President Clerides said that in reaching this decision, he took seriously into account the positions of the Greek government and of the majority of the National Council which supported the need for a joint decision between the governments of Greece and Cyprus.
"I assume responsibility for this decision and I feel the obligation to underline that the sole and exclusive criterion in taking this decision was the interests of the Cypriot people and the broader interests of Hellenism. I accept this decision constitutes a change from a previous one for the deployment of the missiles on Cyprus. However, I do not accept that today's decision was the result of bowing to pressures, threats and blackmail. It was merely the result of the responsible evaluation and realistic joint assessment of the currently existing conditions, factors and prospects concerning, directly or indirectly, the course of our national issue," he said.
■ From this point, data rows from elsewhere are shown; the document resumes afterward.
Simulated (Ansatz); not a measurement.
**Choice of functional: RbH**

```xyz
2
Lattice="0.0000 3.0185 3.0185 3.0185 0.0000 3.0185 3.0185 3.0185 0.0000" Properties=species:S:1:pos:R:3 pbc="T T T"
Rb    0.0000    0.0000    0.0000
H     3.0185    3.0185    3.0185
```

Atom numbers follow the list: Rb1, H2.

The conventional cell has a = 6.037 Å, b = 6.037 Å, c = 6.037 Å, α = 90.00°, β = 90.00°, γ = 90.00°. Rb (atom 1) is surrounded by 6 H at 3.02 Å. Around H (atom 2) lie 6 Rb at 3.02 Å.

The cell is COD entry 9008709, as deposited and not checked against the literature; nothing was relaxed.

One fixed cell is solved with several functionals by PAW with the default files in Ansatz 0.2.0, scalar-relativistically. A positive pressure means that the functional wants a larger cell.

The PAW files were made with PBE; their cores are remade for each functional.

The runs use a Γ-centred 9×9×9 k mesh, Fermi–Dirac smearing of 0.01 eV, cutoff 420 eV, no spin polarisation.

President Clerides said that he neither criticized nor denounced the decision taken for the purchase and deployment of the S-300 missiles on Cyprus as mistaken. He added, however, that he would not be a responsible leader if he had insisted stubbornly on that decision merely for reasons of misconstrued consistency and being aware that its implementation at present would harm the substantive and permanent interests of Cyprus and Greece.
"I wish to underline in particular the fact that the Greek government, in our meeting in Athens today, reiterated its commitment to strengthen the unified defence doctrine even more and its readiness to defend the interests of Cypriot Hellenism and the security of Cyprus in the event of a threat," he added.
President Clerides said that Cyprus now awaited implementation of Security Council resolutions and the fulfillment of international commitments undertaken at the highest level. He added that with its decision, Cyprus is providing the international commu nity with the opportunity of paving the way for the demilitarisation of Cyprus and the resolution of the Cypriot problem, and expects results in a reasonable period of time.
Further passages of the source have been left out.